As shown, the user vehicle 204 is followed by a nearby vehicle 208. The user vehicle 204 has a proximity sensor 112 at its rear end. Of course, a plurality of proximity sensors 112 may be provided in one or more embodiments. As indicated by the dashed lines, the proximity sensor(s) 112 may emit and/or receive one or more signals 212 to determine the proximity of the nearby vehicle 208. In practice, it is noted that the signals 212 will typically not be visible.

Typically, the one or more signals will have a range. As used herein, the range of the one or more signals will refer to the distance within which the one or more signals can be used to detect the proximity of one or more nearby vehicles. It will be understood that this may depend to a certain extend, on the power and sensitivity of the one or more proximity sensors 112 in some embodiments. A warning area, which will be described further below, may be defined by the range of the one or more signals. In one or more embodiments for example, the warning area will be an area within the range of the one or more signals.
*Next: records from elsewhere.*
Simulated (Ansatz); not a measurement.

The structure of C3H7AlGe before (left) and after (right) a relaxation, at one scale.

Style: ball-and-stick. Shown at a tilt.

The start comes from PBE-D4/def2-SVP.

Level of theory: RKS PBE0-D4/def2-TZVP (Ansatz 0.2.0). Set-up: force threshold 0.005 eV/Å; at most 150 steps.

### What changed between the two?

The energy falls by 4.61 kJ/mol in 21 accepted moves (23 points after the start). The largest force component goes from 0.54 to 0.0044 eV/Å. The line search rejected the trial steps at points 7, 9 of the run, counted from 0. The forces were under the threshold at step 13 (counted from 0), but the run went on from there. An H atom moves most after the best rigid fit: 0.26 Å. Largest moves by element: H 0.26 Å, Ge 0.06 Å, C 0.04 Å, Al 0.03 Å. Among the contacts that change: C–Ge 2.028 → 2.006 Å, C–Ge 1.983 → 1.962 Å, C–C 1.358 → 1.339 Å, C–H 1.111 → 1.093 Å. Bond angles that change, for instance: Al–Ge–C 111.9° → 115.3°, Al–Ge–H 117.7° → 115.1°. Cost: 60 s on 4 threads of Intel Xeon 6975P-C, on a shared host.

The user vehicle 204 as shown includes a warning device 116 in the form of a brake light and a user alert device 120 in the form of an alert light near the vehicle's instrument panel. In this manner, the warning device 116 may warn nearby or tailgating motorists as well as the user.

In the embodiments of FIGS. 2A and 2B, a warning area 216 is also illustrated. The warning area 216 is the distance or area within which the warning system will activate an alert or warning. To illustrate, in FIG. 2A, the nearby vehicle 208 is outside the warning area 216 and no other vehicle is present within the warning area 216. Thus, the warning device 116 and user alert device 120 remain inactive. In FIG. 2B, the nearby vehicle 208 has moved to within the warning area 216. For this reason, the warning device 116 and user alert device 120 have been activated. In this case, the brake light and alert light of the user vehicle 204 have been illuminated. In this manner, the user and the nearby motorist are made aware that the nearby vehicle 208 is following too closely or is tailgating. Then, the user may engage one or more defensive driving techniques, the motorist may increase his or her distance to the user vehicle, or both.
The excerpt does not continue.